ERCOT Tech Advisory Committee Briefs
DREAM Task Force’s Work Now Ready for Stakeholder Process
The ERCOT Technical Advisory Committee approved staff’s recommendation to add 200 MW of responsive reserve service.

ERCOT’s Technical Advisory Committee voted last week to dissolve its Distributed Resource Energy Ancillaries Market (DREAM) task force, agreeing the group had brought issues to the forefront that could now be taken up in the ISO’s stakeholder process.

Shell Energy Recommended Plan - ERCOT technical advisory committeeThe DREAM team was created last May to investigate the regulatory and market framework for distributed energy resource (DER) participation in ERCOT’s wholesale markets.

Shell Energy’s Greg Thurnher, the DREAM team’s chair, said the goal was to establish a marketplace where price-taking and price-responsive distributed generation (DG) resources can efficiently coexist.

Expanding the scope of price-responsive loads and resources in security-constrained economic dispatch, he said, more accurately reflects the price elasticity of demand.

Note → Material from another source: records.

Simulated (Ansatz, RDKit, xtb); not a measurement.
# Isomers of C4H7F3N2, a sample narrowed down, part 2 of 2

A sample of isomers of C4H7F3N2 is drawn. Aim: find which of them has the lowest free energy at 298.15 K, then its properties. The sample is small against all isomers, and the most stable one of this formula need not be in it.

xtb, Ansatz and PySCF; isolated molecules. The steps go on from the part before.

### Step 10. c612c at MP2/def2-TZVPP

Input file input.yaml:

“In the eyes of TAC, I think we’ve achieved our charter,” said Thurnher, who represents the Independent Power Marketer segment.

TAC Chair Randa Stephenson, with the Lower Colorado River Authority, agreed and thanked the team for its work. “We’re now at a point where we can vet specific and technical issues through the stakeholder process,” she said, before casting the only abstention in an otherwise unanimous vote.

Thurnher said Shell will sponsor a nodal protocol revision request (NPRR) following up on the DREAM team’s recommendations. He has proposed five market rule changes for price-responsive DG, among them a proposal to exclude the resources from participating in ERCOT’s congestion revenue rights markets.

He would also exclude DG from participating in regulation until distributed storage becomes larger and more cost competitive. DG “is a low-cost hedge, it’s out there and it’s growing. These assets are right-sized and can solve many of the smaller constraints we have on our system,” Thurnher said. “When you have resources with no load responding to the system, they should be given the opportunity to bid into the market and contribute to price formation.”

Kenan Ögelman, ERCOT’s vice president of commercial operations, responded with a spreadsheet listing 15 short- and long-term issues identified by the ISO as needing revision requests or new market rules. “The idea was to put down ERCOT’s perspective on what our needs are,” he said.

Ögelman said staff looked initially at accounting for larger resources and then tried to capture smaller resources. He said the focus was on “what’s in the market, instead of getting these resources participating in the market.”

“Some of these things are what Greg was talking about,” Ögelman said. “We understand your priorities might be slightly different, and we’re happy to work with you and move them up. This is not written in stone.”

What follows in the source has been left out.